Saturday, October 14, 2006
Curiously validating...
This review comes from a feature on "small" books from the blog Seven Impossible Things Before Breakfast:
When You Were Small by Sara O’Leary is a bit different from the previous two. It starts out with a standard picture book premise: Henry always asks his father the same question at bedtime: “Tell me about when I was small.” But, rather than the expected description of a typical babyhood, the reader is then treated to a series of (ahem, pardon me) tall-tale one-liners about a 3-inch-tall mini-boy. My favorite: “When you were small your mother once lost you in the bottom of her purse. When she found you again, you were clinging to an earring she’d lost three years before.” The deadpan text is perfectly countered by sweetly whimsical illustrations by Julie Morstad, in a crosshatching-and-watercolor style that’s kind of like a non-sardonic Edward Gorey. There’s a lot of appeal here: pure silliness that will certainly invoke belly-laughs when read aloud, plus there’s the Borrowers/Littles/etc. phenomenon - that fascination with characters that are so small they can use ordinary objects in completely unintended ways. For example, Henry uses a ruler for a toboggan and his father’s slipper for a bed. And there’s a curious validation in that, too, I think – even the impossibly-small can manage in a too-big world, and Henry always looks like he’s having a pretty good time.

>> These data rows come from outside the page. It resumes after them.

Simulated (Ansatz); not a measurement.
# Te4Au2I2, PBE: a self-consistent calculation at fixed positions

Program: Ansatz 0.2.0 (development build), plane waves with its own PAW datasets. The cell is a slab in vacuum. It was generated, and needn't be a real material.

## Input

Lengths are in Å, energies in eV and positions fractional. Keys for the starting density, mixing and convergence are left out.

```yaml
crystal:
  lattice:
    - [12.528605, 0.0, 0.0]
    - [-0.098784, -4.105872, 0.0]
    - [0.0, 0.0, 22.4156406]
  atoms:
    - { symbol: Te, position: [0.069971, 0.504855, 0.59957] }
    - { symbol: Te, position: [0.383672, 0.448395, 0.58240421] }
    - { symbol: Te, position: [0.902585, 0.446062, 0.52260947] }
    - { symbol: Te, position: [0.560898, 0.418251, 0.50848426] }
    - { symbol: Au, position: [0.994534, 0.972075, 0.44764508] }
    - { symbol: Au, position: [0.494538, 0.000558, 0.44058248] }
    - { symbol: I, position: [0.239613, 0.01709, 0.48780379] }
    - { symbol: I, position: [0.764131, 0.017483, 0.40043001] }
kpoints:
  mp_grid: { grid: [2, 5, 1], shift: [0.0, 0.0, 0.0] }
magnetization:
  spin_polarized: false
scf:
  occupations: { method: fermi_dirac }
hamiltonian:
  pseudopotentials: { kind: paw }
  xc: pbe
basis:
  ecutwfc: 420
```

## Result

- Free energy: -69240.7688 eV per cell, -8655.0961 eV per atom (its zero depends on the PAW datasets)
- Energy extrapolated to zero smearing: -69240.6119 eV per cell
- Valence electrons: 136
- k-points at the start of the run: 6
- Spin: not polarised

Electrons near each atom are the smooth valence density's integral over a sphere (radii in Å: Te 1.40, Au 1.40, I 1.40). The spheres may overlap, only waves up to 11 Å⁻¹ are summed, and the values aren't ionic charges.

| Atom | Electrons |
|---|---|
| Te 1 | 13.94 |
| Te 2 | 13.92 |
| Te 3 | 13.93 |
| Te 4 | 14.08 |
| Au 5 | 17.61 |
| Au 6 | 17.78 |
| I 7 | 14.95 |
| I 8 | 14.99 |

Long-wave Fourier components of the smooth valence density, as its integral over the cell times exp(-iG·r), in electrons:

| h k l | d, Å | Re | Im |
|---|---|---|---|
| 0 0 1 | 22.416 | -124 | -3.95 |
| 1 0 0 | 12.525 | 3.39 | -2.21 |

I discovered When You Were Small by in a very roundabout way – I was trying to find out more about Julie Morstad after (thanks to Julie!) I saw the animated “Maybe Sparrow” video (hauntingly lovely) and the Fox Confessor Brings the Flood CD cover art (spooky, surreal) she created for Neko Case. Sadly, when I tried to get a copy for my library, I was told that the publisher is “out of stock indefinitely.” So, if you run across this one in a bookstore or something, grab it! You may not get another chance!